P68: If men were born free, they would form no concept of good and evil so long as they remained free.
Dem.: I call him free who is led by reason alone. Therefore, he who is born free, and remains free, has only adequate ideas, and so has no concept of evil (by P64 C). And since good and evil are correlates, he also has no concept of good, q.e.d.
Schol.: It is evident from P4 that the hypothesis of this proposition is false, and cannot be conceived unless we attend only to human nature, or rather to God/Nature, not insofar as he is infinite, but insofar only as he is the cause of man’s existence.

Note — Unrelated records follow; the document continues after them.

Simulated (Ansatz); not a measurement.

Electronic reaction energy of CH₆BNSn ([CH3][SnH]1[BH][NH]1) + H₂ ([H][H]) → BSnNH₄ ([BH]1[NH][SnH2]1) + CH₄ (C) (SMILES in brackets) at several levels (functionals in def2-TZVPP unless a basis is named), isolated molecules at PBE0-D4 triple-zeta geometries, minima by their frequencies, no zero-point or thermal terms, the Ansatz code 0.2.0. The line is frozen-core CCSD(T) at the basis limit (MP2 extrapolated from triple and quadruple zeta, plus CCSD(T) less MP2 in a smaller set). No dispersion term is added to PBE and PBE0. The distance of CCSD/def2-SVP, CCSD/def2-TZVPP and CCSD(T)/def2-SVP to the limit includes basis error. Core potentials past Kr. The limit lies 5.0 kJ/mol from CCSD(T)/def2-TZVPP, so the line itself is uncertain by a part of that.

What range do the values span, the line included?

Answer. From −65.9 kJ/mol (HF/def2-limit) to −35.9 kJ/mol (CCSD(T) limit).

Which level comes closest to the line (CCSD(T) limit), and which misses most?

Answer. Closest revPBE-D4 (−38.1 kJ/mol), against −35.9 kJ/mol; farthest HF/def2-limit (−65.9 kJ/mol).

This, and the other things I have now demonstrated seem to have been indicated by Moses in that story of the first man. For in it the only power of God/Nature conceived is that by which he created man, i.e., the power by which he consulted only man’s advantage. And so we are told that God/Nature prohibited a free man from eating of the tree of knowledge of good and evil, and that as soon as he ate of it, he immediately feared death, rather than desiring to live; and then, that, the man having found a wife who agreed completely with his nature, he knew that there could be nothing in nature more useful to him than she was; but that after he believed the lower animals to be like himself, he immediately began to imitate their affects (see IIIP27) and to lose his freedom; and that afterwards this freedom was recovered by the Patriarchs, guided by the Spirit of Christ, i.e., by the idea of God/Nature, on which alone it depends that man should be free, and desire for other men the good he desires for himself (as we have demonstrated above, by P37).